C923: 12 00 00 00 1E 00

Reaching back to our crash course on SCSI commands, we can see by the first 
byte, since the top three bits are all zero, that this must be a six-byte 
command.  And after that, uh, well, we don't really know much of anything.  So 
after digging around some more for something even remotely relevant, I found a 
document dealing with SCSI-2 and SCSI-3 hard disk interfacing--which told me, 
first of all, that $12 was the INQUIRY command, and second, that the fifth byte 
in the command was the length of the message that the Initiator was expecting 
back from the target in response to this command.  Progress!

CD2D: 20 CB CF  JSR  $CFCB   ; Call bank 16:0 (Do INQUIRY command)
CD30: A5 4F     LDA  $4F
CD32: F0 05     BEQ  $CD39   ; Skip over if no error

And this, as we now know, does the phase to phase dance from start to finish, 
and checks the resulting error code to do any necessary error handling.  But 
what of the response?  How do we know what to say from our emulated hard disk 
back to the firmware?  The hard disk interface document had something that 
looked plausible, if overlong (it seems that latter day SCSI drives are 
expected to return 148 bytes instead of 30).  So I expected that I could adapt 
that to suit the purposes of the emulation.

It was obvious that I had to write code to handle more than just the TEST UNIT 
READY command, and that it had to be able to send and receive data over the 
SCSI bus, which it, in its current state, couldn't do.  Eventually I was able 
to get that working and I could see that the firmware was successfully 
negotiating the INQUIRY command *and* coming to the conclusion that it was 
talking to a hard disk.  More progress!

And, as it turns out, this first call in bank 3:1 is what determines what the 
device we're talking to actually is, and it sets up appropriate memory 
locations to signal that to other parts of the firmware.  This is another one 
of those places where the "Technical Manual for the Apple SCSI Card" had a 
useful tidbit, namely a small table that looked something like this:

Code  Device Type
------------------------------
$03   Nonspecific SCSI
$05   CD-ROM
$06   Direct-access tape drive
$07   Hard disk
$08   Scanner
$09   Printer

These device codes are different from the device codes that the INQUIRY command 
returns, and this bit of code also does the translation from one to the other.

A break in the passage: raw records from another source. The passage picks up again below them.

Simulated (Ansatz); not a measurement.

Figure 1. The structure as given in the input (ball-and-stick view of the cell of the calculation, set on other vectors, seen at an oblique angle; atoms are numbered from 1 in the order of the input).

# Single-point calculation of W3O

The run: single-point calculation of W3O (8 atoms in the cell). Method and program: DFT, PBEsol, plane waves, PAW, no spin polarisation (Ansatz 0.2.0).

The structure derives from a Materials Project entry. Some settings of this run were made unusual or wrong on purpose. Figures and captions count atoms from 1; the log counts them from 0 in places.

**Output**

The Next Part, In Which More Progress Is Made
---------------------------------------------

And so, in using similar analysis in the other parts of the code called by bank 
3:1, I was able to discern that after the INQUIRY command, it was calling the 
MODE SENSE, MODE SELECT, READ CAPACITY and READ commands afterward.  And since 
I didn't know exactly what these commands returned, I used the time honored 
method of returning messages consisting of all zeroes.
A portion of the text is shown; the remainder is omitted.